West should set its own red lines, not just accept Putin’s, argues veteran diplomat

Former German diplomat Wolfgang Ischinger says Western leaders should be making more threats and be willing to follow them through.

Sep 28, 2024 - 16:00
West should set its own red lines, not just accept Putin’s, argues veteran diplomat

KYIV — The West should spend less time fretting about Russian President Vladimir Putin’s red lines and set its own, says veteran German diplomat Wolfgang Ischinger.

“Russia keeps saying, if you do this, if you cross this or that red line, we might escalate,” said the 78-year-old onetime chairman of the Munich Security Conference. “Why don’t we turn this thing around and say to them: ‘We have lines and if you bomb one more civilian building, then you shouldn’t be surprised if, say, we deliver Taurus cruise missiles or America allows Ukraine to strike military targets inside Russia’?”

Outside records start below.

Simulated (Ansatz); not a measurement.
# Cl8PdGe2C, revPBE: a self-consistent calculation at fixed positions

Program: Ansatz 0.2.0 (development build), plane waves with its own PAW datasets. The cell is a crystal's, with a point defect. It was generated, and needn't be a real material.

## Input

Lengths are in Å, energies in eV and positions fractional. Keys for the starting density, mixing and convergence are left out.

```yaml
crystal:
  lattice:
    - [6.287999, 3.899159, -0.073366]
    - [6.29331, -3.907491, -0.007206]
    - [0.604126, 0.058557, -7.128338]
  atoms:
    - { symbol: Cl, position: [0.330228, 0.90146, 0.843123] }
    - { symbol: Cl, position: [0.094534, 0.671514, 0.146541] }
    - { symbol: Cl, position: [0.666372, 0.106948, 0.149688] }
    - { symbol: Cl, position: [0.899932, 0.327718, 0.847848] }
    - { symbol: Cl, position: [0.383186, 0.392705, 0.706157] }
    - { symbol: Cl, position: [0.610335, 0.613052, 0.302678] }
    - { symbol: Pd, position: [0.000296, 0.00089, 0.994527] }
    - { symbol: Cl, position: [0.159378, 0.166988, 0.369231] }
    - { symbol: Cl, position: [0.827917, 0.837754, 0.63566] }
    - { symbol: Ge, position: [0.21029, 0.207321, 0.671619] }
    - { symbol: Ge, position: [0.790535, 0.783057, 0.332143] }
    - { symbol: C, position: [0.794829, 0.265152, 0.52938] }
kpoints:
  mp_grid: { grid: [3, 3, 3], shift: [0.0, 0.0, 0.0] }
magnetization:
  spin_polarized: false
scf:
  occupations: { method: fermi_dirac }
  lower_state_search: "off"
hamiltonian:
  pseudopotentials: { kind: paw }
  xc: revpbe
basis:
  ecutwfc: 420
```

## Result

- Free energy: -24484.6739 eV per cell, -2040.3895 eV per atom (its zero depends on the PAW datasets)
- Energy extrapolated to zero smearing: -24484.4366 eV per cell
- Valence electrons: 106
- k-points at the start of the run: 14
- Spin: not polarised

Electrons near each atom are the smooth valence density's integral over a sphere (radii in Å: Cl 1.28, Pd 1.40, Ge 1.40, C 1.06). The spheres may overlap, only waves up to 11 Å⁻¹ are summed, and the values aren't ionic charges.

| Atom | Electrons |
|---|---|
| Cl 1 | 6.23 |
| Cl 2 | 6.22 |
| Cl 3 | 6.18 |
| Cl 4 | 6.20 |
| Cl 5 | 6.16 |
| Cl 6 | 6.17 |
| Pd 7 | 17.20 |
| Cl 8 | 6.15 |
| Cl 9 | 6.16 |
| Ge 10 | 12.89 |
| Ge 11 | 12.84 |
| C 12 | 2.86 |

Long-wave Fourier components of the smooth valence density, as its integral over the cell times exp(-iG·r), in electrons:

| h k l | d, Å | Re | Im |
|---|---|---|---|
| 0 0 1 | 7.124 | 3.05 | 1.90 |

 That way the onus will be on Moscow to decide whether to cross the red lines — or face the consequences.

Talking with POLITICO on the margins of  the recent annual Yalta European Strategy conference, a high-level gathering of Ukrainian and Western leaders and officials, Ischinger, added with a chuckle:  “Of course, as many of my friends remind me, the problem, is that if you paint a red line you’ve got to stick to it. You can’t do what Barack Obama did with his Syrian red line against the use of chemical weapons, which he then didn’t enforce.”

Ischinger is no warmonger. His thinking is also bent towards kick-starting peace negotiations and how to shape the circumstances for a resolution to the war which maintains Ukraine’s independence and sovereignty and advances its ambitions to join the European Union. He sees India’s prime minister, Narendra Modi, as someone who can play a key role as an intermediary in a contact group, which would need to include the Europeans, the Chinese, the Saudis, Qataris and Turks.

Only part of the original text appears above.